It can be defined as the use of an online platform that matches lenders with borrowers to provide unsecured loans. The borrower can either be an individual or a legal person requiring a loan. The interest rate may be set by the platform or mutual agreement between the borrower and lender.

Non-Banking Financial Company – Peer to Peer Lending Platform (Reserve Bank) Directions, 2017

The Reserve Bank of India (RBI), on October 4,2017 issued directions for non-banking financial companies (NBFC) that operate peer-to-peer (P2P) lending platforms. According to the directions, from now on, no NBFC can start or carry on the business of a P2P lending platform without obtaining a Certificate of Registration. Every company seeking registration with the bank as an NBFC-P2P shall have a net owned funds of not less than Rs 20 million or such higher amount as the bank may specify.

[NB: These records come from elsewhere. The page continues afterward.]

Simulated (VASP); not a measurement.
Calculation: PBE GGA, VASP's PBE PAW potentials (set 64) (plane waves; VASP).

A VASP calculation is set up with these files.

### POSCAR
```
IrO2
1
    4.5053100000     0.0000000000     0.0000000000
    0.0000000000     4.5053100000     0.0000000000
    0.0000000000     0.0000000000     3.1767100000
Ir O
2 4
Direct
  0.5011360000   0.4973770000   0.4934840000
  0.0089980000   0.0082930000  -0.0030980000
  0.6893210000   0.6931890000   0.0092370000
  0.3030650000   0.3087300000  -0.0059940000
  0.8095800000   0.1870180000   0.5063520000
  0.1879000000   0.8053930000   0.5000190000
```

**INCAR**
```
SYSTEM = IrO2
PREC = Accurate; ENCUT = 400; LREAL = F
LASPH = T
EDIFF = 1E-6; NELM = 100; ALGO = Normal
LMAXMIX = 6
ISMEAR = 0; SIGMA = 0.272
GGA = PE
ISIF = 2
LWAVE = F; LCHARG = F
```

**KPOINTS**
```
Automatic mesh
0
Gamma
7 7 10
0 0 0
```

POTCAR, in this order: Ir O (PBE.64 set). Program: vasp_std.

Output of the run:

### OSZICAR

Scope of activities of NBFC-P2P

Among several other things, an NBFC-P2P can:

(i) Act as an intermediary providing an online marketplace or platform to participants involved in P2P lending.

(ii) Not raise deposits as defined by or under Section 45I(bb) of the Act or the Companies Act, 2013.

(iii) Not lend on its own.

(iv) Not hold, on its own balance sheet, funds received from lenders for lending, or funds received from borrowers for servicing loans.

(v) Not cross-sell products except for loan-specific insurance products.

(vi) Not permit international flow of funds.

An NBFC-P2P will be expected to:

(i) Undertake due diligence on the participants.

(ii) Undertake credit assessment and risk profiling of the borrowers and disclose the same to their prospective lenders.

(iii) Undertake documentation of loan agreements and other related documents.

(iv) Provide assistance in disbursement and repayments of loan amount.

(v) Render services for recovery of loans originated on the platform.

Prudential norms

(1) The aggregate exposure of a lender to all borrowers at any point of time, across all P2Ps, shall be subject to a cap of Rs 10 lakh.

(2) The aggregate loans taken by a borrower at any point of time, across all P2Ps, shall be subject to a cap of Rs 10 lakh.

(3) The exposure of a single lender to the same borrower, across all P2Ps, shall not exceed Rs 50,000.

(4) The maturity of the loans shall not exceed 36 months.